In January 1953 the Office of Scientific
Intelligence convened a committee to review the UFO "problem". Its
members reviewed "75 case histories of sightings", taking intense
interest in a Tremonton, Utah, sighting that included a Kodachrome
movie of "1600 frames".
At the air force's request, the US Photo Interpretation
Laboratory spent 1000 hours making "graph plots" of the film
frames, concluding that the objects were not birds, balloons,
aircraft or reflections and that they were "self-luminous". In a
tone of reasonable skepticism, it suggested that the public be
educated to avoid hysteria.
But the Office of Scientific Intelligence panel dismissed the
military conclusions, suggesting instead that the mysterious objects
were seagulls reflecting sunlight.
On January 21, 1953, another memo concluded that the panel had found
no evidence of "physical threat to the security of the US". The
convoluted memo stated:
"The subject UFO is not of direct
intelligence interest. It is of indirect intelligence interest
only insofar as any knowledge about innumerable unsolved
mysteries of the universe are of intelligence interest."
But it also noted the potential for "interference
with air defense by intentional enemy jazzing", the possibility
of interference by "overloading communication lines", or the
possibility of "psychological offensive by the enemy timed with
respect to an actual attack".
This report and the original Tremonton "seagull" film were
then made part of an Office of Scientific Investigation briefing on
January 29, 1953, to the entity known as ONE.
The air force briefed ONE on UFOs
the next day and its 11 members included,
"Dr Edgar Hoover [sic], William
Bundy, General H. Pull and Admiral B. Bieri [Eisenhower's chief
of staff]".
These documents reveal that ONE
was an elite think tank within the CIA and that General Smith
created the Office of National Estimates on the issue.
But it was said its "ultimate approval should rest on the collective
judgment of the highest officials in various intelligence agencies".
This was to give it the prestige of the best available and most
authoritative advice from the government.

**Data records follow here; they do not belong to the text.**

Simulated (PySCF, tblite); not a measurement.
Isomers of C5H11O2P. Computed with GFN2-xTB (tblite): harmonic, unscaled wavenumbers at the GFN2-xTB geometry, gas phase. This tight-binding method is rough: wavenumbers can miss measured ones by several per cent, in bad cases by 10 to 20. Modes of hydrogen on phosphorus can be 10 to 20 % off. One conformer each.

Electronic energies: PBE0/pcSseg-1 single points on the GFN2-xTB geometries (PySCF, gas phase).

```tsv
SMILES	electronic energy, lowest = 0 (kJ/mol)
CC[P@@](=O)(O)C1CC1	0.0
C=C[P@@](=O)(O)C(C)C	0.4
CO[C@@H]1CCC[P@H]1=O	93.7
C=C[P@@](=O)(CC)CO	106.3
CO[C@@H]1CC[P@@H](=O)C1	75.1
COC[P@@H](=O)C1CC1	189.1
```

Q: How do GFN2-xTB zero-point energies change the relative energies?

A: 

General Smith created the Office of National Estimates
under the auspices of the National Security Act of 1947. His opinion
was that ONE would form the "heart of the CIA and of the
national intelligence machinery".
William Langer, a Harvard historian, was its chairman, and
while there is no record of whether ONE thought the Tremonton
film showed seagulls or UFOs - or of what the air force told them
the next morning - ONE is as close as we get to a documented
version of the rumored
Majestic-12 group.
With the Cold War in full swing, the CIA was also watching
for UFO activity behind the Iron Curtain. Field stations were to be
alerted to any mention of flying saucers by Iron Curtain countries
and the CIA discovered that the Soviet establishment mirrored its
own ambiguity about UFOs.
The files spotlight Soviet articles in 1968 that show some
scientists thought they were real, while others ridiculed the
sightings as US propaganda.
One Soviet skeptic noted, with tongue firmly in cheek:
"The number of saucers always grows
sharply on the eve of presidential elections. This is difficult
to explain. Maybe people on other planets lay
bets on who will win in the next elections - the Republicans or
the Democrats."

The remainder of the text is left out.